Migration Testing

Schema migrations are one of the riskiest deployment operations. A bad migration can cause data loss, corruption, or extended downtime. Testing migrations before they reach production is essential — and often overlooked.

What Makes Migrations Risky

Risk	Example	Impact
Data loss	Dropping a column that still has data	Irreversible data destruction
Data corruption	Type conversion truncates values	Silent data modification
Downtime	Adding an index on a large table without `CONCURRENTLY`	Table locked for minutes
Failed rollback	Rollback script does not restore original schema	Cannot undo a bad migration
Default value bug	New NOT NULL column without default — existing rows fail	Application errors
Foreign key break	Adding FK to column with orphaned data	Migration fails

Migration Testing Checklist

Test	How
Migration applies cleanly	Run on a copy of production schema
Rollback works	Apply, roll back — schema returns to original state
Data is preserved	Insert known data before migration, verify after
Default values	New NOT NULL column must have a default — verify existing rows
Performance	Adding index on large table must not lock for minutes
Application compatibility	New schema works with both old and new application code

Testing Migrations with Scripts

#!/bin/bash
set -euo pipefail

echo "=== Creating test database from production schema ==="
pg_dump --schema-only production_db > schema.sql
createdb migration_test && psql migration_test < schema.sql

echo "=== Loading seed data ==="
psql migration_test < test_seed_data.sql

echo "=== Recording pre-migration state ==="
psql migration_test -c "SELECT COUNT(*) FROM users" > pre_counts.txt
psql migration_test -c "\d users" > pre_schema.txt

echo "=== Applying migration ==="
psql migration_test < migrations/0042_add_phone_column.sql

echo "=== Verifying migration ==="
psql migration_test -c "\d users"                        # Verify new column exists
psql migration_test -c "SELECT COUNT(*) FROM users"      # Verify no rows lost
psql migration_test -c "SELECT phone FROM users LIMIT 5" # Verify new column accessible

echo "=== Testing rollback ==="
psql migration_test < migrations/0042_rollback.sql

echo "=== Verifying rollback ==="
psql migration_test -c "\d users"                        # Verify column removed
psql migration_test -c "SELECT COUNT(*) FROM users"      # Verify no rows lost

echo "=== Cleanup ==="
dropdb migration_test

echo "=== Migration test PASSED ==="

Testing Migrations in Python

import subprocess
import psycopg2
import pytest

@pytest.fixture
def migration_db():
    """Create a disposable database for migration testing."""
    db_name = "migration_test_" + str(int(time.time()))

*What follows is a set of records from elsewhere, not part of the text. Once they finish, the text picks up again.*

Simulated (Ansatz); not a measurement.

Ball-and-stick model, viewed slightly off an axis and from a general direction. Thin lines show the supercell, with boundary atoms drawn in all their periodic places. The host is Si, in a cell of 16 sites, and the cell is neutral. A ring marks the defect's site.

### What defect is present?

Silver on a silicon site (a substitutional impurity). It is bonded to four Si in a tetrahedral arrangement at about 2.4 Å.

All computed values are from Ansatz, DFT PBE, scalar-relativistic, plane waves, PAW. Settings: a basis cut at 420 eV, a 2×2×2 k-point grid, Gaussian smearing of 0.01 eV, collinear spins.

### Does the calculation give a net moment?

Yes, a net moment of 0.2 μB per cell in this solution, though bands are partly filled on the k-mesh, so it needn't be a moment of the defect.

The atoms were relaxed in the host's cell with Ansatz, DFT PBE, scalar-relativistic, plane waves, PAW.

    # Create database from production schema
    subprocess.run(["createdb", db_name], check=True)
    subprocess.run(
        f"pg_dump --schema-only production_db | psql {db_name}",
        shell=True, check=True
    )

    conn = psycopg2.connect(dbname=db_name)
    yield conn, db_name

    conn.close()
    subprocess.run(["dropdb", db_name], check=True)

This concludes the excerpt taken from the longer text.